The fact that Loyd is pro se does not reduce his obligations under Rule 56. Rather, “liberal treatment of pro se pleadings does not require lenient treatment of substantive law.” Durante v. Fairlane Town Ctr., 201 Fed.Appx. 338, 344 (6th Cir. 2006). In addition, “[o]nce a case has progressed to the summary judgment stage, . . . ‘the liberal pleading standards under Swierkiewicz [v. Sorema, N.A., 534 U.S. 506, 512-13 (2002)] and [the Federal Rules] are inapplicable.' ” Tucker v. Union of Needletrades, Indus., & Textile Employees, 407 F.3d 784, 788 (6th Cir. 2005) (quoting Gilmour v. Gates, McDonald & Co., 382 F.3d 1312, 1315 (11th Cir. 2004)).
IV. Discussion
The complaint can be fairly read to raise the following claims against Driggett: (1) Fourth Amendment violation based on an arrest without probable cause; (2) Fourth Amendment violation based on Driggett's use of excessive force; (3) state law claim of false arrest; (4) state law claim of false imprisonment; and (5) state law claim of assault and battery. (ECF No. 1, PageID.4). The Fourth Amendment claims arise under 42 U.S.C. § 1983.
A. Federal Claims
Section 1983 “imposes civil liability on those individuals who, acting under color of state law, deprive a citizen of, among other things, his federally guaranteed constitutional rights.” Baynes v. Cleland, 799 F.3d 600, 607 (6th Cir. 2015). “To state a claim under § 1983, a plaintiff must set forth facts that, when favorably construed, establish: (1) the deprivation of a right secured by the Constitution or laws of the United States; (2) caused by a person acting under the color of state law.” Id. A private actor may be considered a person acting under color of state law (a state actor) if “(1) the deprivation complained of was ‘caused by the exercise of some right or privilege created by the state' and (2) the offending party ‘acted together with or has obtained significant aid from state officials, or because his conduct is otherwise chargeable to the State.' ” Tahfs v. Proctor, 316 F.3d 584, 590-91 (6th Cir. 2003) (quoting Lugar v. Edmondson Oil Co., 457 U.S. 922, 937 (1982))

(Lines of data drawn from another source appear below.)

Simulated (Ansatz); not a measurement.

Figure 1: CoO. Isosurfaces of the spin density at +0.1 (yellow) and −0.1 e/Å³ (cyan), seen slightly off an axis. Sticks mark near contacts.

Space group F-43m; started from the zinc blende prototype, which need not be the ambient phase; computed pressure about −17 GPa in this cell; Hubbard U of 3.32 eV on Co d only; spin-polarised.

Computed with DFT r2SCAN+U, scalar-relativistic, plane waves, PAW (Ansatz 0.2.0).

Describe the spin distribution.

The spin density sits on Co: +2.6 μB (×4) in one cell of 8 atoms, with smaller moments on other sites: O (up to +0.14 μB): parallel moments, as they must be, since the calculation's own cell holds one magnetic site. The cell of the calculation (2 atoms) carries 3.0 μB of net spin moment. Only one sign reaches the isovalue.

1. Fourth Amendment - Probable Cause to Arrest
As an initial matter, Diggett had sufficient basis to make an initial investigatory stop of Loyd under Terry v. Ohio, 392 U.S. 1 (1968), based on reasonable suspicion that criminal activity (threatening a judge) had taken place at the Autumn Lounge, and that Loyd was the individual who made the threat. In Terry, “the Supreme Court held that when a law enforcement officer has a reasonable, articulable suspicion that a person may be involved in criminal activity, he may, consistent with the Fourth Amendment, conduct a brief investigatory stop of the person.” United States v. Lewis, 843 Fed.Appx. 683, 690 (6th Cir. 2021) (citing Terry, 392 U.S. at 30-31). “A police officer may conduct a brief, investigatory stop [known as a Terry stop] if he has ‘reasonable suspicion' of a person's involvement in criminal activity-past, present, or future.” United States v. Moberly, 861 Fed.Appx. 27, 29 (6th Cir. 2021) (citing Robinson v. Howes, 663 F.3d 819, 828 (6th Cir. 2011)). In Bazzi v. City of Dearborn, 658 F.3d 598, 604 (6th Cir. 2011), the Sixth Circuit stated:
A Terry stop “must be based on specific, objective facts, ” Brown v. Texas, 443 U.S. 47, 51, 99 S.Ct. 2637, 61 L.Ed.2d 357 (1979), and requires that “the detaining officers ... have a particularized and objective basis for suspecting the particular person stopped of criminal activity, ” United States v. Cortez, 449 U.S. 411, 417-18, 101 S.Ct. 690, 66 L.Ed.2d 621 (1981).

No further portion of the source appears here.